Some of the world's biggest brands have boycotted social media platforms to encourage positive change in the way divisive content is handled.
According to the World Federation of Advertisers, a trade body that covers 90% of the world’s advertising spending, almost one third of the world’s biggest brands will temporarily suspend spending on social media or are considering doing so, in response to how platforms such as Facebook, Snapchat and Twitter handle racial intolerance and hate speech.
The boycott marks a shift in the advertising industry and reflects the concerns of consumers and social media users.
The poll covered 58 WFA members responsible for more than $90bn of ad spending worldwide, and include big-name advertisers like Unilever, Verizon, Adidas, Starbucks, Coca-Cola, Ford and HP, among countless other SMEs, who have all paused spending on their social media spending in order to encourage positive change in the industry.
The boycott marks a shift in the advertising industry and reflects the concerns of consumers and social media users. Brands are demanding fundamental changes from social media platforms and more control over where their advertising is placed.
This temporary, one-month boycott is a powerful message that is hoped to have a significant effect on the paid media industry, in the long terms. Platforms such as Facebook have already committed to reviewing how well they protect brands from being placed alongside harmful content, and others are expected to follow suit.

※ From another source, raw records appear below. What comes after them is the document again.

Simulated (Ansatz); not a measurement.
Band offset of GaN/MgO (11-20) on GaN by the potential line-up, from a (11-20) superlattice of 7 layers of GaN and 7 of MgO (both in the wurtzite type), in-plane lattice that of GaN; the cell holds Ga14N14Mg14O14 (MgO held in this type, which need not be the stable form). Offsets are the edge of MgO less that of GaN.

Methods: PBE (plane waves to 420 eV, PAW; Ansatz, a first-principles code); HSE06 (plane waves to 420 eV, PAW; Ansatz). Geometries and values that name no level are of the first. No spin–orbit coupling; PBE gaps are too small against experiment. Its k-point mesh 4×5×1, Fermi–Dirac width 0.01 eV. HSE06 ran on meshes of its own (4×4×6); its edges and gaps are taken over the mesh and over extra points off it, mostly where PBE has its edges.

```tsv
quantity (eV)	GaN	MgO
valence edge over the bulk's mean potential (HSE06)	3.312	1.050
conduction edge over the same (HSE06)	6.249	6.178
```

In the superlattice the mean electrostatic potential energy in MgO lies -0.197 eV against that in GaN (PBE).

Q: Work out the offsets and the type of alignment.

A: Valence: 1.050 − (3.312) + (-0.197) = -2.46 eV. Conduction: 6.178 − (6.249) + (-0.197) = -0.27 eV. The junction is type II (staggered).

This poll from the WFA has shown that companies and consumers are no longer willing to tolerate a reactive approach to the placement of ads.
As one the largest and most powerful marketing tools there is, social media is going to remain an integral part of any brand’s marketing strategy. But this poll from the WFA has shown that companies and consumers are no longer willing to tolerate a reactive approach to the placement of ads. The survey signals an important change in attitude towards a proactive and intentional approach to social media marketing.